Culinary Careers by Rick Smilow and Anne E. McBride is a great overview of the educational and professional pathways to becoming a food professional and a bit of a surprise. Given that the first author is the President and CEO of The Institute of Culinary Education in New York City, I was expecting it to be a propaganda piece for his school; but no way. It's a refreshungly unbiased introduction to the range of educational opportunities and careers available to those who see the world through the lens of food and cooking. I'm sure the temptation to churn the book into a marketing tool for his school must have been tremendous and Mr. Smilow is to be commended for his restraint.
Come to think of it. Not only is the book devoid of propaganda for Mr. Smilow's school, but he and co-author Anne McBride (an adjunct professor in the Food Studies program at New York University) pay considerable attention to ways to enter the culinary profession without going to culinary school.

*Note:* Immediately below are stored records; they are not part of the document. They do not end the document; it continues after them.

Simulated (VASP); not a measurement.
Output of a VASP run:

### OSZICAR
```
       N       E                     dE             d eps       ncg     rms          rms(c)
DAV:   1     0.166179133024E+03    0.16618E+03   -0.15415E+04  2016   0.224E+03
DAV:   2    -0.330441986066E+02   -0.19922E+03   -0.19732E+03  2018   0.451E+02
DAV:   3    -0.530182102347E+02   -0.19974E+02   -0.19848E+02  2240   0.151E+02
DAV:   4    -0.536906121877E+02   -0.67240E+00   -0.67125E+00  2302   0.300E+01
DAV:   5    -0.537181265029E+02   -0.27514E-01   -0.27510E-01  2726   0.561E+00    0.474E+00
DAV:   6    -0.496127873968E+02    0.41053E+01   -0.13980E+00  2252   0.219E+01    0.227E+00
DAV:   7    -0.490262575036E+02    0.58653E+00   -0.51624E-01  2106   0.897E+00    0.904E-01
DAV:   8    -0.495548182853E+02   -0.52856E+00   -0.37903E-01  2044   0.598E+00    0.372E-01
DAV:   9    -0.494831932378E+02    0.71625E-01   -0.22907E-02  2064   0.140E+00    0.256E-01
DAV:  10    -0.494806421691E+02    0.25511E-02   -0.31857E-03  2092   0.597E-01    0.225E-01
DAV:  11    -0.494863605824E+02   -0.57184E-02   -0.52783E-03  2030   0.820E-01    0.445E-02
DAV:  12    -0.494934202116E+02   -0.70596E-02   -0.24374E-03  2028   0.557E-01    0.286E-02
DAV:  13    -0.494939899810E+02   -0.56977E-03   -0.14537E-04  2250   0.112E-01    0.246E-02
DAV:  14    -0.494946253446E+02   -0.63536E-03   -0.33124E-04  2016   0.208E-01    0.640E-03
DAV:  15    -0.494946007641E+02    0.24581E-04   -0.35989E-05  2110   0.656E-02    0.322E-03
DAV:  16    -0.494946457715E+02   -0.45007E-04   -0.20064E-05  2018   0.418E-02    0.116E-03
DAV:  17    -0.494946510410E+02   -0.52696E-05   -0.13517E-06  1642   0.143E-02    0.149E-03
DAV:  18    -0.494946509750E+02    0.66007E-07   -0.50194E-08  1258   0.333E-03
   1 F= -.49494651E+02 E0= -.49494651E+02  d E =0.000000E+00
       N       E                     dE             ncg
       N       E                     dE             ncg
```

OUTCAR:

The intended audience of Culinary Careers appears to be as diverse as the job market it addresses and is refreshingly devoid of the condescending language common to other works of this genre which are typically aimed at high school aged readers. It feels right and real and the writing is crisp and clear. There is a terrific section on how to approach opening a business that I wish I had read before I decided to open a catering business in 1982. (I would not have done it.) And there is a discussion of the merits of becoming an investor in a restaurant that left me wondering why anyone would bother.
Specifically, there is an interview with attorney Mark Seelig who claims to have directly and indirectly invested in at least two dozen restaurants. Seelig counsels that the vast majority of restaurants are lousy investments that never pay back their investors. He explains that he's been investing in restaurants for twenty years, "for reasons not tied to making money on my investment " (emphasis mine) and that they are "probably the worst type of venture to invest in." He then goes on to say that only one out of the "dozens" of his clients who invested in restaurants has ever made money. As much as I would like to speculate about why anyone would invest money he knew he was going to lose, I'll have to leave it to others to explain. Anyway, I doubt that whatever I came up with would be half as clever as the truth.
Now, I no longer care about how to get into a culinary career -I'm already in- so most of the discussion about how to get in was only of passing interest to me. However, I found myself fascinated by the interviews with food professionals that comprise the majority (80%) of the content of the book. In fact I liked this part so much that will I go out on a limb and say that even if you are not interested in entering the food industry, I think you will be intrigued by the testimonies of some of the famous an obscure personalities that populate this section of the book. Dan Barber, a chef whose work I admire but whose on-screen persona makes me claw at my eyes because he reminds me too much my own anxious and goofy stage presence , comes across as the sensitive and careful scholar that I always assumed he was. The interview with Daniele Boulud does nothing to dispel his image as truly great chef and a perhaps even greater businessman and, at the risk of sounding like a groupie, I found it thrilling. Ruhlman and Lidia Bastianiach weigh in, as do a bunch of other celebrity culinarians. But the bulk of the interviews are with people you probably know nothing about, and probably never will, unless you read the book.